Recommended Hardware Configuration

Cloudera Data Science Workbench hosts are added to your CDH cluster as gateway hosts. The recommended minimum hardware configuration for Cloudera Data Science Workbench gateway hosts is:

Resource Type Master Workers Notes
Supported architecture     Intel 64 bit, AMD 64
CPU 16+ CPU (vCPU) cores 16+ CPU (vCPU) cores  
RAM 32+ GB 32+ GB  
Disk Space  
Root Volume 100+ GB 100+ GB

If you are going to partition the root volume, make sure you allocate at least 20 GB to / so that the installer can proceed without running out of space.

Application Block Device 1 TB -

The Application Block Device is only required on the Master where it is mounted to /var/lib/cdsw.

You will be asked to create a /var/lib/cdsw directory on all the Worker hosts during the installation process. However, they do not need to be mounted to a block device. It is only used to store client configuration for HDP cluster services on Workers.
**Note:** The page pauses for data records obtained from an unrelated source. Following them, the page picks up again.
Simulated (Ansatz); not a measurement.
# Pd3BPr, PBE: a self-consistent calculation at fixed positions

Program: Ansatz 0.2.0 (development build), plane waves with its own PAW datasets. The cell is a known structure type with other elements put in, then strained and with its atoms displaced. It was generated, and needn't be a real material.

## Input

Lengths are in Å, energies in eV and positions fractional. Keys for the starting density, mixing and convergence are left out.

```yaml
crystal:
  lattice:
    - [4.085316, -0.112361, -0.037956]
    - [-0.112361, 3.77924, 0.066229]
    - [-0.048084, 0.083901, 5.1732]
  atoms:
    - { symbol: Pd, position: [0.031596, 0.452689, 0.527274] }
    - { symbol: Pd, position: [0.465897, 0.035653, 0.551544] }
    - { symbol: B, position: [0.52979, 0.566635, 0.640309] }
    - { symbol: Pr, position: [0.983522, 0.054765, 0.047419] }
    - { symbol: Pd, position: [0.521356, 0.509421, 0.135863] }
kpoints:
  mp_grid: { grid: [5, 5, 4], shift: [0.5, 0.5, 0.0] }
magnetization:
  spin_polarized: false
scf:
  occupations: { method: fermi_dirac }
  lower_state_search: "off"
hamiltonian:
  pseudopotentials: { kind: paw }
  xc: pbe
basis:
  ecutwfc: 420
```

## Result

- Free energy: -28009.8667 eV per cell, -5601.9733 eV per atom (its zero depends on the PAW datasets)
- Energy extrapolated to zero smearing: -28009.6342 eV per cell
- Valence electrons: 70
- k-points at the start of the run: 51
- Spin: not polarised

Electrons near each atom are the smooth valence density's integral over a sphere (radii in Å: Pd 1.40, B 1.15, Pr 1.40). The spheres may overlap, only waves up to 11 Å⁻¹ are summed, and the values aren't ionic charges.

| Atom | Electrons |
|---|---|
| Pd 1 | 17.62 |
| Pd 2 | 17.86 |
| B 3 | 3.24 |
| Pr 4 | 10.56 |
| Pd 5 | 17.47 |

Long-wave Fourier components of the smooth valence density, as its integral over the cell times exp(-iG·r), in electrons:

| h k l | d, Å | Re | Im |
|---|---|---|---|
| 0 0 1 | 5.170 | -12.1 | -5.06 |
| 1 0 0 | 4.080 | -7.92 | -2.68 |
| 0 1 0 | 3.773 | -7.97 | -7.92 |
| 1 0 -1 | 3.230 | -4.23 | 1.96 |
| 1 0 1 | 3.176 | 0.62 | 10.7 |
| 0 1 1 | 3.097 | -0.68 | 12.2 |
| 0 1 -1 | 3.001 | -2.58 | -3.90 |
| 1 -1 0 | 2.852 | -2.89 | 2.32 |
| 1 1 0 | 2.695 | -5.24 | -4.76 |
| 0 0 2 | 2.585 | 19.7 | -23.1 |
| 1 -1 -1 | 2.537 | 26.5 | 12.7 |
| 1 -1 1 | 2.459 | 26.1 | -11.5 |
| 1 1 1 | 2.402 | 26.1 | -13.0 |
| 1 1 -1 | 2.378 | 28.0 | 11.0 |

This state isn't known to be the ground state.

Docker Block Device 1 TB 1 TB The Docker Block Device is required on all Master and Worker hosts.

Scaling Guidelines

New hosts can be added and removed from a Cloudera Data Science Workbench deployment without interrupting any jobs already scheduled on existing hosts. Therefore, it is rather straightforward to increase capacity based on observed usage. At a minimum, Cloudera recommends you allocate at least 1 CPU core and 2 GB of RAM per concurrent session or job. CPU can burst above a 1 CPU core share when spare resources are available. Therefore, a 1 CPU core allocation is often adequate for light workloads. Allocating less than 2 GB of RAM can lead to out-of-memory errors for many applications.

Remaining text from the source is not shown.